Friday, March 4, 2016

Architectural Phases

A typical architectural project has seven phases.  All projects go through these various steps, though on smaller residential projects there is often blurring of boundaries between the some phases.  The phases are:
Existing Conditions and Code Research
Schematic Design
Design Development
Construction Documents
Permitting
Bidding and/or Negotiations
Construction Observation

 Phase 1 – Existing Conditions and Code Research

The first two steps in any project are often critical for success.  We start by researching the appropriate zoning code that applies to the site.  Zoning varies from city to city AND from neighborhood to neighborhood.  San Francisco has a great on-line map that makes basic zoning research easy:

http://propertymap.sfplanning.org/?dept=planning

The second step is to spend a day measuring the existing building and site.  From these measurements a three dimensional computer model is created from which the existing floor plans, sections, exterior elevations and site plan are generated.  Given that these drawings are the basis of all future work, it's critical that they are accurate.  Therefore we do not work with plans drawn by others.  A survey may be required by a professional surveyor.

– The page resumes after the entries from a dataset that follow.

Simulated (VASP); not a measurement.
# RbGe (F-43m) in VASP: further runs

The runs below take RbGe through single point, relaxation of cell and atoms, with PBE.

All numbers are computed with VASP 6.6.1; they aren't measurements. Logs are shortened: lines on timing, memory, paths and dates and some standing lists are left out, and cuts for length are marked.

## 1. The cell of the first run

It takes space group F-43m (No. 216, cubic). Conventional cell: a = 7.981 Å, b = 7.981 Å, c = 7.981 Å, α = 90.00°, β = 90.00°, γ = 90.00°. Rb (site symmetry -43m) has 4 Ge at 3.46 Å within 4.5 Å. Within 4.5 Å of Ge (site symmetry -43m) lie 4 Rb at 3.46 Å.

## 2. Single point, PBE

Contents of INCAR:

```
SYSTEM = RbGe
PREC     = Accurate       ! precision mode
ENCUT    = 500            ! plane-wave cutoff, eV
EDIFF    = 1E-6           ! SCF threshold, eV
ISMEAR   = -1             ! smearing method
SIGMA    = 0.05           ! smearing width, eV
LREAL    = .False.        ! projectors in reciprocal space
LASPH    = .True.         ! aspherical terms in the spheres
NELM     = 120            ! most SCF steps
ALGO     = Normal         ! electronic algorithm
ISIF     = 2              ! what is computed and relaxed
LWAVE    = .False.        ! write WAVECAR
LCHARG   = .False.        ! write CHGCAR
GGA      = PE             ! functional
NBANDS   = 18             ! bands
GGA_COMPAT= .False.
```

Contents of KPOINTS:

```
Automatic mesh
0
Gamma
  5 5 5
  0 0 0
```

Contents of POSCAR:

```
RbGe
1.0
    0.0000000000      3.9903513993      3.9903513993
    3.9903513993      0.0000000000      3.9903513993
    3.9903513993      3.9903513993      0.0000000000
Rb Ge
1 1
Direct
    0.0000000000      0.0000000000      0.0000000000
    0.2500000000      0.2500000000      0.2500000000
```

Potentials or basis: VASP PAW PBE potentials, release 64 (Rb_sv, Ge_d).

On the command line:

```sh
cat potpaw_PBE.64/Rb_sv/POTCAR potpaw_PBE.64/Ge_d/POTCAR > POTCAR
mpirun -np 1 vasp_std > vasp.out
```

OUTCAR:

 Phase 2 - Schematic Design

Once the existing conditions are drawn, we meet with the client to discuss/sketch their design requirements in greater detail.  From this meeting the first set of schematic floor plans and three dimensional line drawings are created.  Typically two to three floor plans are presented to the client.  Based on the client's feedback the design is refined and presented again.  Depending on both the client and the job, we may create several iterations of the schematic design.  The time frame varies greatly for this phase, it may be as little as a month or as long as several months.

At the end of Schematic Design the drawings can be sent for preliminary construction bidding and engineering.  Additionally, some clients elect to hire a contractor to work with us through the remainder of the phases to manage cost.

 Phase 3 - Design Development
 
In this phase, we begin to develop the details of the design.  In contrast to Schematic Design where, for example, we develop the overall floor plan of a kitchen that simply indicates where the big blocks of cabinetry are located, in Design Development we will develop the actual cabinet sizes and refine the proportions.  

At the completion of Design Development, the documents can be utilized for structural engineering and for energy analysis.  We also generate a procurement schedule of fixtures and finishes that need to be selected.  Some clients prefer to select their own fixtures and finishes, however, the majority would benefit from the help of an interior designer.  An interior designer can reduce the time involved selecting fixtures/finishes by narrowing the options and ensuring that the final result is a coherent visual whole that improves the client's property value.


 Phase 4 - Construction Documents 

The bulk of the work we do happens in this phase.  The construction documents are developed sufficiently for construction and that means a tremendous amount of detail drawings.  Ideally, the major design details should be drawn to avoid confusion during construction.  These include window and door details, cabinetry details, roof overhangs, connection details of decks, guardrails, etc.  If left undrawn, many design decisions are made by the contractor and the final result may not reflect the design intent. 

The construction documents represent the final design approved by the client.  With our assistance, the client should review the drawings very carefully as changes made later can add substantial cost, both in professional fees and construction change orders.

 Phase 5 - Permitting

The construction documents are submitted to the city Planning and Building Departments for review.  If the project is an interior remodel then it will not be subject to Planning review and in some cities may obtain an over-the-counter permit.  If exterior changes are required, the process could be quite lengthy.  Once the drawings have been reviewed, the city will send the architect “plan check comments”.  These are usually small revisions that need to be made to the drawings to be code compliant.  Most projects have one round of comments, but some may incur a second round.  Once all changes are accepted by the city, the permit is issued to the general contractor.

 Phase 6 - Bidding and/or Negotiations

While the drawings are being reviewed by the city, the project is sent to general contractors for bidding.  Typically three to four contractors bid on a job.  We can give the client  recommendations of qualified contractors or work with the client's contractor.   Throughout this phase we are available to answer questions, do walk-throughs of the job site with contractors and review the final bids with the client.

 Phase 7 - Construction Observation 

At this point, the general contractor becomes the lead person on the project and we take a support role.  The GC is responsible for all aspects of construction including inspections and construction methods.  We will be available to address any issues and visit the site as needed.  The amount of construction observation required varies greatly.  Existing buildings usually have more construction issues that need addressing.  Once construction is finished, we do a final walk-through of the job site.